National Accounts & Major Retailers

National Accounts & Major Retailers — B&Q, Topps Tiles, Travis Perkins

Managing national accounts at blue-chip retailer level is a different discipline to most other commercial roles. The stakes are high, the buyers are experienced and well informed, and the margin for error is small. With revenue responsibility of circa £20m across accounts including B&Q, Topps Tiles and Travis Perkins, this period of my career gave me a commercial education that I have drawn on in every senior role since.

I inherited these accounts from a predecessor, which meant the relationships and the commercial history came with them. Getting up to speed quickly, understanding the dynamics of each account and establishing my own credibility with heads of buying and category controllers was the immediate priority. These are not relationships that reward a slow start.

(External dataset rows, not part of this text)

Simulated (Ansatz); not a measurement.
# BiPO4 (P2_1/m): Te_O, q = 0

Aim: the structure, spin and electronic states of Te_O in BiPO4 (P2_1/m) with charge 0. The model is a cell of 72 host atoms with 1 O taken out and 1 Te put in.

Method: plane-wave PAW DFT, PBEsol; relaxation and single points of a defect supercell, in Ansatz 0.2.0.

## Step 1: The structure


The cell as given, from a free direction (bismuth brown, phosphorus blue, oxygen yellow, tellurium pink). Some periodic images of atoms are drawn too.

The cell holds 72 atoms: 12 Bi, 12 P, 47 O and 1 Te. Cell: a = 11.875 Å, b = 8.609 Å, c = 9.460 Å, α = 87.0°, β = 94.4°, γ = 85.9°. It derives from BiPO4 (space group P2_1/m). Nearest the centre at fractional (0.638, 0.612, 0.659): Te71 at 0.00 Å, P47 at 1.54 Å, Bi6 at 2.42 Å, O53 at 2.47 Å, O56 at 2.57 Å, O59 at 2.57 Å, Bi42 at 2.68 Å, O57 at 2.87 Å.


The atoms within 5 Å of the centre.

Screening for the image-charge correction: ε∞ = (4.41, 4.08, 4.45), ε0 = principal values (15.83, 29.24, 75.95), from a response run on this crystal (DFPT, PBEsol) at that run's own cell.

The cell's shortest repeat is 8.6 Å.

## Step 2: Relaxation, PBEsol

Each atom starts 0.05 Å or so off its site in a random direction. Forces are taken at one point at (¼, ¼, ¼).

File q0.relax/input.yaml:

The scope of the work was broad. Day to day it covered everything from pricing and promotional planning through to category management, range development and joint business planning. At its most demanding it involved navigating commercial disputes and performance issues  conversations that require both commercial rigour and the ability to hold a constructive relationship under pressure simultaneously.

The central commercial challenge across all of these accounts was margin. Major retailers are skilled and persistent in their pursuit of better pricing, and maintaining a position that worked for the business whilst remaining competitive enough to protect and grow the range required constant discipline and a clear understanding of where the lines were. That tension  between what the retailer wants and what the business needs is one that sharpens your commercial thinking quickly.

Across the accounts I grew revenue, secured new range listings, and successfully defended the range against competitor activity on more than one occasion. That last point is worth noting in major retail, keeping a listing is sometimes as hard as winning it in the first place, and doing so requires an ongoing demonstration that your range is earning its space.

What this experience gave me, more than anything else, was a rounded and deeply practical commercial grounding. An understanding of pricing strategy and how margin is built and eroded. A way of thinking about category and range that starts with the customer and the channel rather than the product. And a clear sense of how buyers make decisions and what genuinely influences them. Those three things, developed at this level and at this scale, have informed the way I have approached every commercial leadership role I have held since.